In the past, I have recommended Flash Video (flv) as the best way to get video content online and make it available to users. However, I think my opinions about this are starting to change. H.264 is such a good codec that can be played by so many devices that even Flash running in a browser and play it. It's that easy to play.
<video> is now on the scene and it is reinforcing the idea that we can have a positive video experience without all the buffering and stuttering and general flash slowness. Don't get me wrong, I love flash, I started making websites in flash, I still do a fair amount of AS3.
But flash is slow. It's slow how Ruby is slower than C. Ruby is still great to use and I use it for all my web applications now, but it's slowness is acceptable because of the level of abstraction and productivity gains. All technologies have tradeoffs. However, I am starting to think that flash's slowness is not a tradeoff that is good for consumers of video content.
Apple TV (which is made from piece of crap parts) can play 720p video just fine. Heck, even the original xbox using XBMC can play some HD content from what I hear. Yet give an SD flash video to either and watch them cower in fear. Web sites shouldn't require users to have beastly machines just to enjoy the content.
Flash is bad for video unless it can speed up and become transparent. For now, it's very visible that it is working too hard to perform a job that we already solved in much better ways.

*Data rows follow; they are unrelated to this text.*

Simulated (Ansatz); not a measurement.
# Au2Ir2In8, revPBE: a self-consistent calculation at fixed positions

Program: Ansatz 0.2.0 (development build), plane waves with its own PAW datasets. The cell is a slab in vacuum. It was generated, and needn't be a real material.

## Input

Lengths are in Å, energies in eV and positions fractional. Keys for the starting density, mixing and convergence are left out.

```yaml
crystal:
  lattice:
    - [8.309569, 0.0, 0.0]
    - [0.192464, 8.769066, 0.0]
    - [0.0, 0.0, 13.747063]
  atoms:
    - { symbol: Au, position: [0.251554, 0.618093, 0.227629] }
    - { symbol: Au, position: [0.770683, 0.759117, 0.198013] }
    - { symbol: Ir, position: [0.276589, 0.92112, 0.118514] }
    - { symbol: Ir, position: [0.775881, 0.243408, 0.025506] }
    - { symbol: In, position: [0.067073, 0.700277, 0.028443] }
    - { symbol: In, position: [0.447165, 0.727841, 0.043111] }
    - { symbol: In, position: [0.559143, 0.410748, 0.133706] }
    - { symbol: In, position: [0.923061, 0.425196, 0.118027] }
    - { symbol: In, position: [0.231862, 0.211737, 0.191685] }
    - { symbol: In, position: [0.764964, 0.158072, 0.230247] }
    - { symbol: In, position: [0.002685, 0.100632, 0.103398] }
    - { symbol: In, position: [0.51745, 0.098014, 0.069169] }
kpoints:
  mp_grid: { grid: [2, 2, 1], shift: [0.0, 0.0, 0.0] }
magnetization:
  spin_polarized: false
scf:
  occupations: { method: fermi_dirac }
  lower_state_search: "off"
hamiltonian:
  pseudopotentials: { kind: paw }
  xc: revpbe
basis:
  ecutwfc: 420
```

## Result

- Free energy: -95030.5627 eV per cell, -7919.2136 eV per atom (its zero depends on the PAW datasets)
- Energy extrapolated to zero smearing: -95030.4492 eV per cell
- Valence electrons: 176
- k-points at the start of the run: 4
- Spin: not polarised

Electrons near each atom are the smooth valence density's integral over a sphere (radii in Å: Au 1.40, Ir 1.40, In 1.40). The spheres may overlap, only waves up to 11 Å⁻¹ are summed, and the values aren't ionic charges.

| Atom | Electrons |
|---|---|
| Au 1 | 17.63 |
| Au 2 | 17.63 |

All is not Roses with <video>
My issue with <video> is this: how do you interrupt the show for commercials?
I assume current flash players just use AS code to determine those sorts of things and possibly even load each segment as a different FLV. While most of this can be duplicated in JS, that would be far more hackable than AS from inside the browser. I could rid myself of commercials forever, but then the video hosting site would go out of business.
Has anyone tackled this problem? Is this something where commercials just have to be integrated into the stream?